Monday, October 24, 2005

Why Not Use A Pencil?

We've all had that moment of sudden inspiration, the rare instance where the muse plops on our head and says, "Time to be creative!" We frantically rush for a piece of paper, table napkin, your shirt, whatever. We grab our pen, hurriedly scrawl down our ideas, desperately trying to outpace the already-starting fade-out that idea's doing in our head...

Phew. Exhausting to even think about, isn't it? Now think about this. What if I told you about an amazing instrument that won't smear during your scrawlings, takes up less paper space than a pen, is dirt-cheap, available everyhere, is often made of recycled materials, AND actually helps the creative process in your brain? Would you want one?

Well, they're easy to get. The instrument I'm talking about is...a pencil.

I'm serious. Using a pencil for brainstorming, instead of a pen, my creative scribbles have gotten amazingly better. Here's my reasoning.

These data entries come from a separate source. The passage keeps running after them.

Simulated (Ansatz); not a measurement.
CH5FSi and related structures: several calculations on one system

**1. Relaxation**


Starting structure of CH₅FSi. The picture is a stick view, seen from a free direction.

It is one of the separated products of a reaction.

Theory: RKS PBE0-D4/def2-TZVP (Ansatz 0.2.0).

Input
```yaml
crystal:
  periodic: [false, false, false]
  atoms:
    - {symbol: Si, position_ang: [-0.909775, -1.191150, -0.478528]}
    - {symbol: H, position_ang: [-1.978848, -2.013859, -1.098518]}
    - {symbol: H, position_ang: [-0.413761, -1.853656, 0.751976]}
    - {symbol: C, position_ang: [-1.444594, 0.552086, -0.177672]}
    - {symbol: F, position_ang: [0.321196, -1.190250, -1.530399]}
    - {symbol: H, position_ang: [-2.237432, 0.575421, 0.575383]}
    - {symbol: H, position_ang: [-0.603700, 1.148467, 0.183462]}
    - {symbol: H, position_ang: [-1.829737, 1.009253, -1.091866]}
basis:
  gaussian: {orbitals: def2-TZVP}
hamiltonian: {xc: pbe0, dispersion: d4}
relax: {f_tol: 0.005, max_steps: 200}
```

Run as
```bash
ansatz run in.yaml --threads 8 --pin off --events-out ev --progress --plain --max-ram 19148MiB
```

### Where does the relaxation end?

1. Nothing Permanent Can Stay
Have you ever tried to erase ink with an erasable pen? It leaves big stains on your paper, faded words still visible. Yecch. And that's for the erasable pens; if you're working with an ordinary pen, break out the White-Out. With a pencil, you can erase easily, OR scratch something out. This helps your mental state out a lot, as mentioned below.

2. Brainstorm Forecast
When scrambling to write out an idea, you're aware this is the first level. Your brain isn't trying to slap extra requirements for coherence and structure on pencil scribblings. You're unbound; you can write with abandon. With a pencil, you don't have ink bindings or having-to-go-back-over-that-word-because-the-ink-faded-for-no-reason annoyances.

3. Lightning Hands!
I just write faster with a pencil. I'm not worrying about the ink smearing, spontaneous dry-ups, how neat it looks, etc. Tossing out these subtle blocks makes my hands rush across that page even faster than my typing (which is no slouch at 60 words per minute!).

I'm sure it's not for everyone. But with pencils being so helpful in my haphazard creative bursts, I thought it something everyone could try. See if a pencil can't give a few more seconds to your next brainstorm, instead of a pen.